Minister's move to prop up rubber prices will squeeze STC funds 

M Anand  
May 17: The recent announcement by the union minister of commerce, Ramakrishna Hedge, that the government would buy 20,000 tonnes of natural rubber from the market to prop up prices is likely to put a heavy financial burden on the State Trading Corporation (STC).

The STC and Kerala government's Rubber Cooperative and Warehousing Corporataion (RCWC) have already purchased an estimated 30,000 tonnes from the market. According to market sources, the purchases were made at the rate of about Rs 35 per kg.

The price of rubber has since slipped to less than Rs 25 per kg and hence the two outfits have already faced a notional erosion of Rs 30 crore on a conservative estimate. This estimate, however has not taken into account the holding and other costs incurred by the corporations.

If the commerce minister's announcement were to be implemented, the STC may have to dole out another Rs 50 crore, assuming the purchases were to be made at the current price of about Rs 25 per kg. The holding cost on fresh purchaseswill further add to the burden on the corporation.

If one were to club these purchases together, the average cost of purchase for the corporations would work out about Rs 31 per kg. The notional erosion in the stock purchased, would become real losses, should the corporations sell below this bench mark.
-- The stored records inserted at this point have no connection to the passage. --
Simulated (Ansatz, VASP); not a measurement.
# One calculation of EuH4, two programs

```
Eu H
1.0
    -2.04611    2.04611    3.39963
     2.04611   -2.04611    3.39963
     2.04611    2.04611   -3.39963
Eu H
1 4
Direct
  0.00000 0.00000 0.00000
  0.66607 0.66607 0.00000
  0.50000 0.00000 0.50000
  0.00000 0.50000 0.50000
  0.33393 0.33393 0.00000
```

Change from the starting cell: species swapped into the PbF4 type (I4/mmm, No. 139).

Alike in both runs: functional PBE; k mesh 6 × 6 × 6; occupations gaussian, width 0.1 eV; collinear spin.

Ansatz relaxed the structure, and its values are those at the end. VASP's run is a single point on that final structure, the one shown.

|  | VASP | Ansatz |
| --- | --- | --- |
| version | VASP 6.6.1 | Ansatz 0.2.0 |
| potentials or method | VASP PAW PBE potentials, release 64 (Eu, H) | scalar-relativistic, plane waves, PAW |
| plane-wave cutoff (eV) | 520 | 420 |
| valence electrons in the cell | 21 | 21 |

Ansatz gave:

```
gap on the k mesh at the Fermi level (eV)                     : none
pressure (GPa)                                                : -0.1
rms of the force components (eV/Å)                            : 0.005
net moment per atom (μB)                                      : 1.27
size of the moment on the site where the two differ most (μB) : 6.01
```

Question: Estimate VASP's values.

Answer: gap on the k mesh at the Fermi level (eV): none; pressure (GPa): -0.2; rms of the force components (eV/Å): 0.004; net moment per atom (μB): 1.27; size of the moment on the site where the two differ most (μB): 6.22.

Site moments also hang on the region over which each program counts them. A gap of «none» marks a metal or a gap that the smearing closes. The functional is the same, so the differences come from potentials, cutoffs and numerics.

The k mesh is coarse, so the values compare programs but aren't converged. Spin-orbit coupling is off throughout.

At the macro level, the fall in tax collections will give the government a hard time in keeping down the fiscal deficit to acceptable levels. Budgetary allocations to these corporations may not consequently increase much. This may restrict the corporations' ability to hold on to the stocks they have acquired.

Though fresh purchases may prop up prices in the short term, the long term repercussions may be difficult to manage. Offloading the stock in the market, when there is a revival in rubber prices will be a tricky task. If the corporations do not time their sale well, they may push prices down, thereby drawing further flak.

However, current indications seem to suggest that a revival is still faraway. The commercial vehicle industry, which accounts for a bulk of tyre production, is yet to show any signs of revival and tyre sales in the original equipment segment too are expected to remain sluggish. In fact, automobile industry sources do not expect any improvement during the first half of the current year. The second half too, may not witness any significant turnaround.

With freight still very weak, the demand for tyres in the replacement market too is unlikely to revive. The current financial year is therefore expected to be a tough one.And if the commerce minister chooses to continue supporting the 10 lakh strong rubber farming community, the STC and RCWC may quite possibly have more work to do in the market during the course of the current financial year.